Morality lessons in a feel good movie
Today's Hollywood produces movie after movie about humanity's negativity and our inevitable dystopian future. If not that, then the movie is an obvious homage to something so outlandish that it's not to be taken realistically. In Good Company, however, takes the opposite approach, showing genuine familial, work, and romantic relationships. With nearly no twists or surprises, almost no exaggeration whatsoever, this movie delivers as intended.

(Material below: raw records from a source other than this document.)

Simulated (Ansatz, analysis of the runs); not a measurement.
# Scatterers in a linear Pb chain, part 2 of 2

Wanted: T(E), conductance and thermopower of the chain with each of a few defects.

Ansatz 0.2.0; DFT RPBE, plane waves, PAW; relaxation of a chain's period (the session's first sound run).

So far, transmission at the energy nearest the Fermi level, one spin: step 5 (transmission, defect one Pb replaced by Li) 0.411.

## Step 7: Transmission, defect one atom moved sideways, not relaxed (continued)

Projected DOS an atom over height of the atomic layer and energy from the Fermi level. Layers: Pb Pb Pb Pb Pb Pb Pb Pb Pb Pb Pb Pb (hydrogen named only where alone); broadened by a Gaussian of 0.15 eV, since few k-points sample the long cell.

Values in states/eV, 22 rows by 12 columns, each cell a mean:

Dan Foreman (Dennis Quaid) is the director of marketing for a company being purchased by a multination conglomerate. Corporate restructuring brings about the obvious changes. As a result, most of Dan's team is fired, and his position is usurped by Carter Duryea (Topher Grace) - as the young, brash, conceited yet overmatched, buzz-word spouting whiz-kid - making Dan the second fiddle. Just like a formulaic black-white movie, where the white character inevitably learns to dance from the black character, Carter soon learns from the wiser, experienced, and worldly sage of marketing. Just think of Dan as Miyagi and Carter as Daniel-San; it only takes one good butt-kicking, literally in this movie, to realize how incompetent and unprepared you are when faced with an experienced adversary.
When Carter meets Dan's georgous, college-bound daughter Alex (Scarlett Johansson), sparks fly, adding yet another juxtaposed subplot amidst the struggles of life, love, and corporate advancement.
Overall it's a decent, albeit predictable, somewhat bland movie that if nothing more, provides a reason to ogle Johansson and see Quaid turn in a great performance.